Editor: Shabiran Rahman • srahman@library.uwaterloo.ca

CONTENTS TDR HOME PAGE HAS A NEW LOOK

Some of you may have noticed the recent 'cosmetic' changes to our web pages. In late December the layout and organization of our web pages changed significantly. We moved to using rollovers and changed the colour scheme and organization of information. A great deal of work went into deciding how best to present our data and how to use some more up to date web tools. The general consensus has been very positive. The process is, however, ongoing and many new tools and help files will be added over the next few months.

Possibly more significant is what happened behind the scenes. From the user perspective our retrieval system has moved to a newer and much faster Unix system. This has allowed for significant improvements in retrieval times as well as allowing us to mount larger data sets with millions of observations (such as the LFS and the World Trade DataBase). The new system has also given us expanded disk options and our collection is now close to 100 GBs with room for another 100 GBs.

HOW TO PREPARE WEB RETRIEVAL DATA FOR STATISTICAL ANALYSIS:
A step by step account by Jack Cooper

In the last issue of Data Links, I presented a summary of resources for helping with the analysis of statistical data at the three universities. In this article, we will look at an overview of how to prepare the data retrieved by the web retrieval system for analysis by a statistical package.

To illustrate, let us look at an example using the 1997 Survey of Consumer Finances for Individuals. This survey contains information on income and labour-related characteristics of individuals. Suppose I wish to analyze several characteristics of Ontario income earners in 1997. In particular, I want to examine the relationship of several factors on total individual income for individuals who earn more than 50% of their household's income. In this example, I wish to use SPSS to perform the analysis.

First, I need to select the proper choices on the data retrieval page for the SCF-IND 1997 data set:

I've entered a Unix ID and selected the option to Keep Information for seven days. I do this if, for any reason, I need to re-retrieve the data while I am preparing it for analysis.
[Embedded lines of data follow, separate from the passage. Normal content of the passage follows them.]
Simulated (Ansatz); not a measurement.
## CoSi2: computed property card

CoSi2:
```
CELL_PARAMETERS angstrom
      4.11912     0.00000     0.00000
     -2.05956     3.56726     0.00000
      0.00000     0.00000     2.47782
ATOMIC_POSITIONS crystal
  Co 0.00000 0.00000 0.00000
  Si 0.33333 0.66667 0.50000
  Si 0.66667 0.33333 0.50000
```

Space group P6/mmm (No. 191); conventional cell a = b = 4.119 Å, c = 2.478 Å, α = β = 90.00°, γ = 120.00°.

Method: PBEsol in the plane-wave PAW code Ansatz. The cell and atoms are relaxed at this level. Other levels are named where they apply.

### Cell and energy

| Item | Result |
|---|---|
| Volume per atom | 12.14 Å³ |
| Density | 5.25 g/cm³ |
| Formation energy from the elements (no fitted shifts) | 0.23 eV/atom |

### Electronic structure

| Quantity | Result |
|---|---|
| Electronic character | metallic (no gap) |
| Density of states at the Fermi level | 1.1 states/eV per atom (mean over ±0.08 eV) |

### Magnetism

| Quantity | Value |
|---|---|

In the prov subsetting box, I've chosen Ontario in order to restrict data retrieved to only Ontario individuals. (I could have done this later on by a different method, but doing this now on the web retrieval form saves a lot of work.)



Click to enlarge:

I've chosen a set of variables I think I will need for my set of analyses in SPSS:

To be safe, I've chosen a larger group than I will probably use so I won't have to return here and do another retrieval. I've chosen SPSS for Windows as the Output type, and I've specified a listing file to be created. Let me explain these last two choices in some more detail.

 

Click to enlarge:

Would I still have been able to analyze this data in SPSS if I had kept the default Output Data Type (ASCII - comma delimited)? The answer is yes. If I had saved my data as an ASCII file, I would still be able to analyze it in SPSS using the import data feature, which would convert my data from ASCII format to the internal format used by SPSS. The advantages of specifying SPSS as the output type is that the labels are (somewhat) kept intact, and the variable names are automatically preserved. Also, by saving the output as an SPSS data set, the data can be immediately read by SPSS. However, the disadvantages to saving as an SPSS file instead of an ASCII file are that there are some glitches in the automatic conversion process–not all information about the variables and labels is automatically preserved in the SPSS file. By saving the file as ASCII and then importing it into SPSS, I will be required to perform more manual work, but I will also be more assured of the integrity of the data and variable information.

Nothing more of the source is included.